In this work we present MultiEmo, a multilanguage benchmark corpus of consumer opinions, developed on the basis of PolEmo 2.0 [19]. The original collection was created to fill the gap in datasets annotated with sentiments for low-resource language, such as Polish. However, the results of this work show that perhaps treating Polish as a low-resource language is no longer correct (Sect. 7). It can certainly be said that the number of corpora annotated with sentiment for the Polish one is very small (low-resource in this domain, Sect. 3). Low-resource languages often provide a wealth of information related to the culture of the people who speak them. This knowledge concerns intangible cultural heritage, which allows a better understanding of the processes that have shaped a given society, its value system and traditions. These factors are important in the process of determining the sentiment of texts written by a person belonging to a particular cultural group.
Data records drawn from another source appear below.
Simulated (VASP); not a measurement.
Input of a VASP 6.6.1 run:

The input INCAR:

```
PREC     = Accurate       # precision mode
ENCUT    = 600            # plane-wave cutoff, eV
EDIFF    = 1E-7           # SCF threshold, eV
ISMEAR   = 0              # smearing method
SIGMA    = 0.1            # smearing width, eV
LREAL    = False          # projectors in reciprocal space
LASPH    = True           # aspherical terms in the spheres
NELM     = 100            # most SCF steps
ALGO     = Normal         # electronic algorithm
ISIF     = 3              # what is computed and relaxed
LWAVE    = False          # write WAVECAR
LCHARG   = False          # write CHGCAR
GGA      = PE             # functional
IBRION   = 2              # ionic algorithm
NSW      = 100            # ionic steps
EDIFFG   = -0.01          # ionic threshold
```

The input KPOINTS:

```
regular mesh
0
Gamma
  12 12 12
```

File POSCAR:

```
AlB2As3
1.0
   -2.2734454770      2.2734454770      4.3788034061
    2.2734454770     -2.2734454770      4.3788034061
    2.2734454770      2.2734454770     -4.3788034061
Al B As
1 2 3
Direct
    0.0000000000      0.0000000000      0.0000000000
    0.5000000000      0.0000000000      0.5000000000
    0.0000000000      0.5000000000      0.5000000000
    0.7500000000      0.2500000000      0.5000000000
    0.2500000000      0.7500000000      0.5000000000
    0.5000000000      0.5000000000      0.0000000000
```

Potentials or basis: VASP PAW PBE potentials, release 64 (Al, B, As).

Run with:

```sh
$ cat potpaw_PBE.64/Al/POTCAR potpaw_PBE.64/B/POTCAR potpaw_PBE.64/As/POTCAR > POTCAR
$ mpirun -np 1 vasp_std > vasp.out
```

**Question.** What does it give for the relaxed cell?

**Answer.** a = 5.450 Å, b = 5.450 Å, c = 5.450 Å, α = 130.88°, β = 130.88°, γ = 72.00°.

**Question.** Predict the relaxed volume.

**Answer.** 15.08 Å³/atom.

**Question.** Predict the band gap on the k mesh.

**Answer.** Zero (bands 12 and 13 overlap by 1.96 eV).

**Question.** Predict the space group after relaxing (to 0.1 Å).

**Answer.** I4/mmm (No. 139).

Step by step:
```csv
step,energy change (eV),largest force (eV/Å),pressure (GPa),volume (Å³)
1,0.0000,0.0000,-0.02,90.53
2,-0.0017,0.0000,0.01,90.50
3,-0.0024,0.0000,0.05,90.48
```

MultiEmo allows building and evaluating a sentiment recognition model for both high-resource and low-resource languages at the level of the whole text, as well as single sentences, and for different domains. A high level of Positive Specific Agreement (PSA) [13] was achieved for this set, which is 0.91 for annotations at the text level and 0.81 at the sentence level. It turns out that the collection is very well suited for the evaluation of modern deep language models, especially cross-lingual ones. To the best of our knowledge, there is no other such large publicly available dataset annotated with a sentiment, allowing simultaneous evaluation of models in 3 different aspects (3M): multilingual, multilevel and multidomain.

We also present the results of classification using selected recent deep language models: XLM-RoBERTa [4], MultiFiT [8] and the proposed new combination of LASER+BiLSTM, using the Language-Agnostic SEntence Representations (LASER) [2] model to evaluate the quality of cross-lingual sentiment recognition zero-shot transfer learning task.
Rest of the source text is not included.